Documentary filmmaking in the North East has grappled with subjects that reflect the region’s diverse ethnicity and culture heritage. The subject matter includes biopics, insurgency, folk music and underdevelopment. These films have been produced independently or backed by government organisations such as the Films Division and the Public Service Broadcasting Trust. Here are five titles that provide a primer to the non-fiction cinema that has won acclaim, National Film Awards, and festival exposure for filmmakers from the region.
AFSPA 58 (2007) In 2004, Thangjam Manorama, a 32-year-old woman from a village in East Manipur, was arrested and reportedly raped and killed in police custody. The circumstances of her death and its subsequent cover-up sparked widespread outrage and protests against the Indian Army and the government. National Film Award-winning Haobam Paban Kumar, who was born and raised in the state, was a final-year direction student at the Satyajit Ray Film & Television Institute of India in Kolkata at the time. He rushed home along with his camera to record the protests. The film also focuses on the everyday brutality of life in Manipur.
Songs of Mashangva (2010) Christianity and pop culture have challenged the traditional culture of the Tangkhul Naga tribes in the hills of North East India. Oinam Doren’s film captures the efforts of folk musician Rewben Mashangva to keep local traditions alive. Mashangva, who stands out with his traditional “haokuirat” hairtsyle and boots, performs across India and Southeast Asia with his nine-year-old son Saka, spreading the message that some songs have no end.
Doren started exploring the project when he was in college in Shillong in 2000 and heard Mashangva’s first album, Tantivy. “The music of the album lacked maturity and form but the lyrics and the unique tune rooted to Tangkhul Naga folk music touched me completely,” Doren said. “It was something I had never heard before. Years have passed. Rewben has grown both in music and status, and I have become a filmmaker.”
Songs of Mashangva is the first in a three-part series. The second film is the recently completed documentary The Next Song. The third film is a proposed fictional comedy titled The Lonely Village, about a musician who is forced to take up another trade.

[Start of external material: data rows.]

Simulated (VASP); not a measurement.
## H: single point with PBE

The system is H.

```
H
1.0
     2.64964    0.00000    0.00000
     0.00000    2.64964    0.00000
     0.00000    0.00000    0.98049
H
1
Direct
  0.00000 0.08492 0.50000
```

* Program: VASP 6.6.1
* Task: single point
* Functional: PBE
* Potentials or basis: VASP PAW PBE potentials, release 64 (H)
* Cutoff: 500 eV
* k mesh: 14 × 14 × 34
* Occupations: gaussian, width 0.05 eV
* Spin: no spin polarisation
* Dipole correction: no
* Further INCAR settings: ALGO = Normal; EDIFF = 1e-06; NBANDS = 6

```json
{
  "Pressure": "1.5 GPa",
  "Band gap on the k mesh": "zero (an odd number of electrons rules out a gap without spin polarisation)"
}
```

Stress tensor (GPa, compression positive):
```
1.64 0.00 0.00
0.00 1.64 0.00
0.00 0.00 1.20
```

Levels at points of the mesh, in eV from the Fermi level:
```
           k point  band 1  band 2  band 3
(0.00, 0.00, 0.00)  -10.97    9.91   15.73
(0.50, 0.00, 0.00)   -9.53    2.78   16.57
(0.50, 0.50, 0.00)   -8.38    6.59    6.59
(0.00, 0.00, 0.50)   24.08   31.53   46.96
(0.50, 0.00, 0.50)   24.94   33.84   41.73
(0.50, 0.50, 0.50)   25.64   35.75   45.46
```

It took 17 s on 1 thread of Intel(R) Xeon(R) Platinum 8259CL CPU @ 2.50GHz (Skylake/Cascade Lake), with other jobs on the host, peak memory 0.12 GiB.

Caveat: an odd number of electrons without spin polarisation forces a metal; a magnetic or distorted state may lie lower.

Rahashyar Bitchaku (2012) This unusual documentary by Altaf Mazid covers the life and times of popular pulp writer Ranju Hazarika. He has been churning out stories and novels since the 1970s, and has published nearly 700 books. The unconventional narrative style uses dramatisations of scenes and characters from Hazarika’s life and work.
Manipuri Pony (2012) Aribam Syam Sharma is one of the best-known filmmakers from the North East. Manipuri Pony traces the history of polo in India, which had its origins in Manipur. The film reveals lesser-known facts about the origins of the sport and contrasts them with the current decline in status of the Manipur pony.
Tezpur 1962 (2015) Samujjal Kashyap’s documentary revisits the situation in Tezpur at the height of the Indo-China War of 1962. It also traces the contributions of members of the community-based Youth Emergency Organisation, who held their ground to protect Tezpur from Chinese invasion. “The film is a tribute to those civil soldiers and unsung heroes who took up the mantle of vigilantes despite having no defence resources at hand and were also unsure of the consequences in the face of a massive onslaught by the Chinese who were on the verge of usurping Tezpur,” Kashyap said.